Today, the U.S. Environmental Protection Agency (EPA) announced a settlement with Par Hawaii Refining, LLC over Clean Air Act and Emergency Planning and Community Right-To-Know Act violations at its oil refining facility on Komohana Street in Kapolei, Hawaii. The facility will pay a $176,899 penalty and implement changes to improve safety and reduce the risk of accidental chemical releases.
“EPA is committed to protecting refinery workers and surrounding communities by ensuring companies implement safety measures and then carefully abide by them,” said EPA Pacific Southwest Regional Administrator Martha Guzman. “Settlements like this serve notice to companies that they must follow the law by acting to prevent incidents from occurring. These such efforts help protect workers, communities located near refineries, other potentially at-risk groups, and the environment.”

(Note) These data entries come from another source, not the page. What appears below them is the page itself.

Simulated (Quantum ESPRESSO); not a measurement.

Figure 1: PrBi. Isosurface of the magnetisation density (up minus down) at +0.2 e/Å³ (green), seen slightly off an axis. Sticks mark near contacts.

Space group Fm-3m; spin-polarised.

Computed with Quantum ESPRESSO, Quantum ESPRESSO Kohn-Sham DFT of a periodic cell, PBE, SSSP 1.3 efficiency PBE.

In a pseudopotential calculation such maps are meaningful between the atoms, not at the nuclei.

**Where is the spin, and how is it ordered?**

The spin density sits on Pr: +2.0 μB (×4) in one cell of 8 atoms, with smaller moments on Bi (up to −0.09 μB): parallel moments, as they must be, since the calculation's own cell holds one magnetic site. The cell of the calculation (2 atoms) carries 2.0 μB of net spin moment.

In March 2016, EPA inspectors found violations of the Clean Air Act’s chemical accident prevention requirements under the facility’s Risk Management Plan (RMP), as well as the Emergency Planning and Community Right-To-Know Act (EPCRA). These included process safety information errors, such as inaccurate piping and machine diagrams. EPA also found several operating procedures that were unclear, not current, and were missing information, in addition to mechanical integrity failures. Other violations included failures to immediately notify the state emergency response commission and the local emergency planning committee of releases of sulfur dioxide above the reportable quantity, which occurred on several occasions in 2014 and 2015.
A separate settlement was reached in February 2021 with another Par Hawaii facility in Kapolei for violations of the Clean Air Act and the Resource Conservation and Recovery Act. More information on this is available here.
Under the settlement being announced today, in addition to paying a penalty, Par Hawaii Refinery will complete a set of compliance tasks to ensure appropriate equipment operating conditions. Par Hawaii must certify completion of all tasks before December 2023.
When properly implemented, an RMP may help prevent accidental chemical releases and minimize impacts to public health and the environment at facilities that store large amounts of hazardous substances and flammable chemicals. Under federal law, the facility’s RMP must be up to date and resubmitted at least once every five years. RMPs are used by EPA to assess chemical risks to surrounding communities and to prepare for emergency responses.